To discover and experience Jesus Christ in our midst
To cultivate mutually encouraging relationships
To participate in God’s mission to the world

Opening Prayer

Responsive Prayer — Psalm 35

Lord, you have seen this; do not be silent.
    Do not be far from me, Lord.
Awake, and rise to my defense!
    Contend for me, my God and Lord.
Vindicate me in your righteousness, Lord my God;
    Do not let them gloat over me.
Do not let them think, “Aha, just what we wanted!”
    Or say, “We have swallowed him up.”
May those who delight in my vindication
    Shout for joy and gladness;
May they always say, “The Lord be exalted,
    Who delights in the well-being of his servant.”
My tongue will proclaim your righteousness,
    Your praises all day long.

Summary

We are continuing our sermon series entitled God’s Vision for a New Humanity throughout which we are studying the latter part of the book of Romans. When we are moved by the mercies of God, and when our minds have been renewed to grasp his will, all our relationships become transformed. Having established love as the governing principle of Christian life together (vv. 9-16), Paul now turns to its most demanding application: the posture believers are to hold toward their enemies. Four negative commands structure the passage, if we add verse 14 which anticipated it: do not curse (verse 14), do not repay evil for evil (verse 17), do not take revenge (verse 19), do not be overcome by evil (verse 21). Because the Christian ethic is never merely prohibitive, and the Christian life is not defined by what it refuses but by what it actively pursues, each of the negative commands is paired with a positive counterpart. The cumulative weight of these four couplets, then, can essentially be boiled down to the fact that retaliation, in any form, has no place in the community shaped by the mercies of God.
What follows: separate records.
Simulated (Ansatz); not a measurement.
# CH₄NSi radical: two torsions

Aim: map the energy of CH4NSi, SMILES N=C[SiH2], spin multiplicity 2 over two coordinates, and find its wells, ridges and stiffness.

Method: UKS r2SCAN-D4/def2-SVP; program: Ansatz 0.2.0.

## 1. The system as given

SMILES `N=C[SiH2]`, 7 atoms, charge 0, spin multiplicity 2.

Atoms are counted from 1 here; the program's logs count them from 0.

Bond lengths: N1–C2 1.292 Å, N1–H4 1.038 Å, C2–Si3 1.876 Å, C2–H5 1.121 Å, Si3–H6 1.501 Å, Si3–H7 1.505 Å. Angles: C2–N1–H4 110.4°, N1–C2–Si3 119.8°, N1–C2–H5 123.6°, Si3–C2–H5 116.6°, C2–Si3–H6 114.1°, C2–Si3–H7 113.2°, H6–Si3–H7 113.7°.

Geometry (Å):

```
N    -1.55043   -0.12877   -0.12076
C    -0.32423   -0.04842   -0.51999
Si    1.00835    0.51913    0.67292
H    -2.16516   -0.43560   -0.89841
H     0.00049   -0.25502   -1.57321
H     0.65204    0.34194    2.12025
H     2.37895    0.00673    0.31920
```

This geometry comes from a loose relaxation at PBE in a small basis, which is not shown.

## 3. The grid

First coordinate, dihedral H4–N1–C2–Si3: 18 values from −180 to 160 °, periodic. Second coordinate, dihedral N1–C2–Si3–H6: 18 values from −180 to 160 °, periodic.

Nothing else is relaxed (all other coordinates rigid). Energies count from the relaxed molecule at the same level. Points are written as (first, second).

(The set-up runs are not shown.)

The positive commands deliberately draw on the Old Testament. The prohibition of personal vengeance in verse 19 quotes Deuteronomy 32:35 and situates the Christian's restraint in a theologically grounded deference to divine justice rather than a simple passivity or moral indifference. God is not absent from the moral order but is its guarantor. The exhortation to feed and give drink to one's enemy in verse 20 follows Proverbs 25:21-22a almost verbatim. The reference works on multiple levels. First, it echoes Jesus' own teaching on love for enemies (Matthew 5:43-44; Luke 6:27-35). Second, feeding and giving water to our enemy is similar to the actions Jesus recommended as expressions of this love: turning the other cheek and giving our shirts to those who ask for our coats. And third, such a response to our enemies is a practical way of putting into action our “blessing” of those who persecute us (verse 14). 

The meaning of the "burning coals" that follow in Proverbs 25:22b remains exegetically ambiguous in both its original context and Paul's application of it. Paul may intend that acts of unexpected kindness expose and deepen the enemy's guilt before God, which can either drive them to repentance or intensify the weight of judgment, should repentance not follow. More likely, he is noting a possible outcome while leaving the moral calculus entirely with God — which is, after all, precisely his point.

As mentioned last week, this ethic does not float free of its theological foundation, and our series title points us to anticipate where the passage must finally land. Paul's language throughout Romans 12 is saturated with the pattern of Christ's own self-giving. The living sacrifice discussed in verses 1-2 finds expression here, in the command to absorb harm without retaliation and to actively serve the one who inflicts it. Thankfully, we do not have to do this on our own strength, for who could possibly deny themselves for the sake of their persecutor out of their own selfish willpower. The non-retaliatory suffering of Christ is the redemptive act that makes this posture both possible and intelligible. Peter draws the connection explicitly. Christ "when he suffered did not threaten, but continued entrusting himself to him who judges justly" (1 Peter 2:23). The new humanity God is forming through the gospel is one that bears the pattern of its Lord, not overcoming evil by matching it but by bearing it, and by that bearing, defeating it. Overcoming evil with good is not a simple moral strategy or a nice sentiment. It is a participation in the way of the cross, where the evil of the world was overcome by the sacrificial love of God in Jesus.

Discussion Questions

1. Looking at the Bible

  • Share with the group some key phrases or ideas that stood out to you from the passage.

2. Looking at Jesus

  • God himself, in Christ, chose to absorb the evil done against him rather than immediately repay it. In other words, we are the enemies God fed and gave drink to. What does that tell us about how God has dealt with our evil, and how does that change the way we think about the evil done to us?

3. Looking at Our Hearts

  • Focus on verse 18. What does this note of realism tell us about the nature of Christian moral effort? What comfort might it offer in relationships where peace feels out of reach?
  • Retaliation in any form is forbidden here, but our instinct toward getting even runs deep. Where in your own life do you find retaliation showing up in subtle forms?
    • Consider: withdrawing from someone in your community group who wounded you, the tit-for-tat scorecard that is running in the background of a marriage or friendship, the contempt or dismissiveness you might feel when someone’s politics grate on you, etc.

4. Looking at Our World

  • It's almost natural to respond to evil by joining in, matching hostility with hostility, outrage with outrage. Where do you see that pattern most clearly in the culture around us? What would it look like to interrupt it with good instead?
  • Oftentimes we can equate justice and personal vindication, i.e., if I don’t make someone pay, they’ve gotten away with it. How does Paul's assurance that vengeance belongs to God challenge that instinct? Does it feel like a comfort, a threat, or something else?

Prayer

Pray for each other: Share any prayer requests you have.

Pray for those struggling with difficult relationships. Pray for them to see these not only as trials to endure but also as opportunities to glorify Christ.